By Drew Hinshaw and Stacy Meichtry 

Investigators are looking into whether Air Algérie flight 5017 was downed by storms along the southern rim of the Sahara, killing all those aboard and renewing questions about safety in a region where rapid growth in air traffic outpaces improvements in infrastructure and the management of airspace.

French troops were combing a three-hundred-meter radius of sand, soot and twisted metal debris near the town of Gossi in Northern Mali. The painstaking search, which began late on Thursday after the plane went missing for nearly a day, uncovered one of the jetliners' two black boxes but no signs of life.

"There are, alas, no survivors," French President François Hollande somberly told reporters on the steps of the Élysée Palace in Paris. The French government put the death toll at 118 people.

Officials in France, which lost 54 nationals on the flight, cautioned it was too early to ascertain the cause of the crash. But French officials ruled out the possibility the plane was shot down, which is a source of concern in a region rife with jihadist insurgents.

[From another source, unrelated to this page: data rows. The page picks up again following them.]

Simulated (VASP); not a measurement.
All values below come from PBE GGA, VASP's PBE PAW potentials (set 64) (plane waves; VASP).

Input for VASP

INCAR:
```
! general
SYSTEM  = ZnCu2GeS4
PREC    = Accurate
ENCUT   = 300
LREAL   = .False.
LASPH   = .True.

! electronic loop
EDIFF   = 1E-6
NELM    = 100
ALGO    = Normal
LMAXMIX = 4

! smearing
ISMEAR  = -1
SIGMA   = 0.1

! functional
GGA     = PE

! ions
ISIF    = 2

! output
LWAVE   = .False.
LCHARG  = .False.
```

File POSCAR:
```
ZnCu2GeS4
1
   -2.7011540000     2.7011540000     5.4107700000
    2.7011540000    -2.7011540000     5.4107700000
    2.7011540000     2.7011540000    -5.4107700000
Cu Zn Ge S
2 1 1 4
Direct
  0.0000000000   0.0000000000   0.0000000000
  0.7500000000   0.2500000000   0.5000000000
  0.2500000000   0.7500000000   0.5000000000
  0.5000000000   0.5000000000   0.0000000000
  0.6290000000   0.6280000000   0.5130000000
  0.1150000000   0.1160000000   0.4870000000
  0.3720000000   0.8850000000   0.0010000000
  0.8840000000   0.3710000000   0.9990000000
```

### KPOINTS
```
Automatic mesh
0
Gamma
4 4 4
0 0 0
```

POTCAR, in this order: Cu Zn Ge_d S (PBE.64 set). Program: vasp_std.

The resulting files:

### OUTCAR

The fact that crash debris is concentrated in a relatively small area, officials said, suggested the plane had disintegrated on impact rather than breaking up in the air as the result of a midair explosion.

Instead, investigators were exploring the possibility the Boeing MD-83 ran into sand and lightning storms that severed ground-control communication with the plane and caused the crew to lose their grip on the aircraft. "What I can tell you with certainty is that some significant storms were active in the area," French Foreign Minister Laurent Fabius said. "The crew specifically signaled its intention to change course due to weather before contact was lost."

Africa remains one of the world's most accident-prone regions for air travel, despite recent improvements in the continent's safety record. Africa's airports and air-traffic control are straining to keep up with a burgeoning air-travel industry fueled by economic growth across the region.

Passenger volumes grew 5.5 % last year and 7.5% the year before, according to International Air Transport Association estimates. And airlines are racing to buy enough planes to keep pace with demand.

In Ghana, the number of local airlines has tripled from two to six in the space of three years. In Nigeria, airports that just a generation ago didn't receive U.S. carriers now welcome daily flights from the likes of Delta Air Lines, Inc. War-torn Ivory Coast boasts Air Côte d'Ivoire, an Air France-KLM Group unit. Even tiny Gambia has its own regional-carrier, Gambia Bird.

The surge in African air travel has come despite the difficulties of flying there. Information on weather along flight paths often is unreliable. Pilots on the continent complain of patchy radar coverage. The protocol for switching from one control tower to another relies on outdated practices, some analysts say. And some air-traffic controllers appear inattentive and are difficult to understand or go silent over the radio, pilots say.

Meanwhile, many airports lack runway lights or functioning electric generators to kick in when blackouts strike. Only 11 of the continent's 54 countries have met 60% of the steps demanded by an International Civil Aviation Organization audit, which include measures like training ground crew and renovating hangar facilities.

"Safety in Africa is still not where it should be," said Nick Fadugba, chief executive of London-based African Aviation consultancy. "It is getting better slowly, but there's a lot left to be done."

The airplane that crashed on Thursday was operated by Swiftair SA, a Spanish charter company, with a Spanish crew. Swiftair said it was "too early to talk about the causes of the accident and we are not in a position to give additional information."

Burkina Faso, where the flight departed, has one of Africa's better safety records, said Elijah Chingosho, secretary-general of the African Airlines Association, an umbrella group of carriers on the continent. "The authorities there are quite good," he said

But Mali has a weak central government and in effect is a divided nation, with its northern regions under the control of Tuareg minorities. On Friday, Malian President Ibrahim Boubacar Keita asked France to lead the inquiry into the crash, Mr. Fabius said, with the help of Mali, Burkina Faso, Algeria and Spain.

The location of one black-box recorder was a sign the inquiry into the crash was making progress after a rocky start. The jetliner went missing for nearly a day after ground controllers lost contact with it over northern Mali. French jet fighters combed the area's arid landscape for more than six hours without finding a trace of the crash, according to the French military.

A breakthrough occurred late on Thursday when officials in Burkina Faso got a phone call from a villager who had spotted the plane's wreckage near the town of Gossi, not far from the northern city of Gao.

France dispatched a Reaper drone aircraft to verify the wreckage before dispatching a hundred troops in helicopters and trucks to the area in the early hours of Friday, army spokesman Col. Gilles Jaron said on Friday. They were joined by 60 Malian troops and 40 Dutch soldiers, Mr. Fabius said.

French officials noted the crash site is about a six-hour drive from Gao. Sandy terrain and stormy weather were rendering the recovery efforts very difficult, Mr. Fabius said.